After the war, he said, the lack of a diploma bothered him. He obtained the necessary literature books from the school district and tried to study them on his own, but he gave up, saying they were "the most boring thing I ever saw," and too difficult to plow through alone.
Cusick said the diploma will be one of his most prized possessions.
Much meaning: Hobaugh, who was a high school student in Armstrong County, said he, too, realized he would be called to the military and quit high school before being drafted shortly afterward. He said that though he did earn a GED, his new diploma "means an awful lot" to him, more he thinks, than "those who got it at the right time."
Hobaugh was a corporal in what was the Army Air Force, serving as a mechanic on airplanes and engines.
Drafted in school: Krichko, who was drafted during his senior year at Hickory, said school officials were supposed to give him a diploma but never did.
A private first class in the Army's 286th Joint Assault Signal Corps, he went to work at Westinghouse after the war, and he was there more than 40 years.
Krichko said he will take his diploma home, "put it on the wall and look at it."
Change in law: Superintendent Karen Ionta said the event was made possible by a change in state law in June, 2001, when then-Gov. Tom Ridge signed "Operation Recognition," a law that allows Pennsylvania school districts to award diplomas to honorably discharged World War II veterans.
Giving the keynote address Monday was Maj. Grey Berrier, of the National Guard's 107th Field Artillery based in New Castle.
He told the group of about 800 high-schoolers and local veterans that the three diploma recipients represent "what has been called in America our greatest generation."
He said veterans have paid for American Constitutional rights with their "blood, sweat and tears."
"Freedom isn't free," he said. "It comes with a price." He said students who don't know what to say to veterans should simply say thank you.
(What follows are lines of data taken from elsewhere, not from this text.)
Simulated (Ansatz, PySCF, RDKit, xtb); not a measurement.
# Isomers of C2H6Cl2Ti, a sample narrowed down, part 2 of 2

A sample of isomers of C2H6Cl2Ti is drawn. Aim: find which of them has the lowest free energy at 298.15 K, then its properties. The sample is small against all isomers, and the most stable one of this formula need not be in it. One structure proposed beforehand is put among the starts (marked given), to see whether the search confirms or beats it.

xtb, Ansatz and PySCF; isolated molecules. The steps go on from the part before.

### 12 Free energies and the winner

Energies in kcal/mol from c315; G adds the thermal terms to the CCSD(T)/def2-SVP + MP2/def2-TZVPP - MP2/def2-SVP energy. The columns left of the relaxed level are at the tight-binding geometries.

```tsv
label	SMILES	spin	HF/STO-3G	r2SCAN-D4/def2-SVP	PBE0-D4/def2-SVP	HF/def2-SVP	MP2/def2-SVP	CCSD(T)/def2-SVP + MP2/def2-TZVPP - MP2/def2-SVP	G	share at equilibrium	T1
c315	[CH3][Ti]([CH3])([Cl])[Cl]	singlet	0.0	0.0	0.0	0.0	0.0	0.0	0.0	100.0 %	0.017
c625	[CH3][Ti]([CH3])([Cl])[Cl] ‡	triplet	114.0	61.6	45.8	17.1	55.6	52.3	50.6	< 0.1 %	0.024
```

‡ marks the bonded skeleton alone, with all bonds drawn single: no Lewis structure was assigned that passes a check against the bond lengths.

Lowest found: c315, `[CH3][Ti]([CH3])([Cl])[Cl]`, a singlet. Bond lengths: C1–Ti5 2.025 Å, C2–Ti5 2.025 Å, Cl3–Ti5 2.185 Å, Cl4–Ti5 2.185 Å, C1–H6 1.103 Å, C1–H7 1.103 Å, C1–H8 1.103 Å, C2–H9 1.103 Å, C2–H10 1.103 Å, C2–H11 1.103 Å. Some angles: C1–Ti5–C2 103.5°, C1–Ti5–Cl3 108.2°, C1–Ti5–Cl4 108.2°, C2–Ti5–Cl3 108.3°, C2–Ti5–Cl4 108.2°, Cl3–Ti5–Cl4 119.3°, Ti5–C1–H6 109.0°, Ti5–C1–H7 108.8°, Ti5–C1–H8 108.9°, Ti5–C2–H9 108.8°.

He added, "Take the time to talk to them. Let them know you appreciate their service."
Patriotic music: The program included patriotic selections from the Hickory High School bands and Chamber Singers. Second-graders from Artman Elementary, dressed in sailor outfits, also sang "We Love the USA." The color guard from the Hermitage VFW took part.
Mrs. Ionta said after the program that the district would like to offer the program every year and invited other veterans who did not receive diplomas to contact the school district.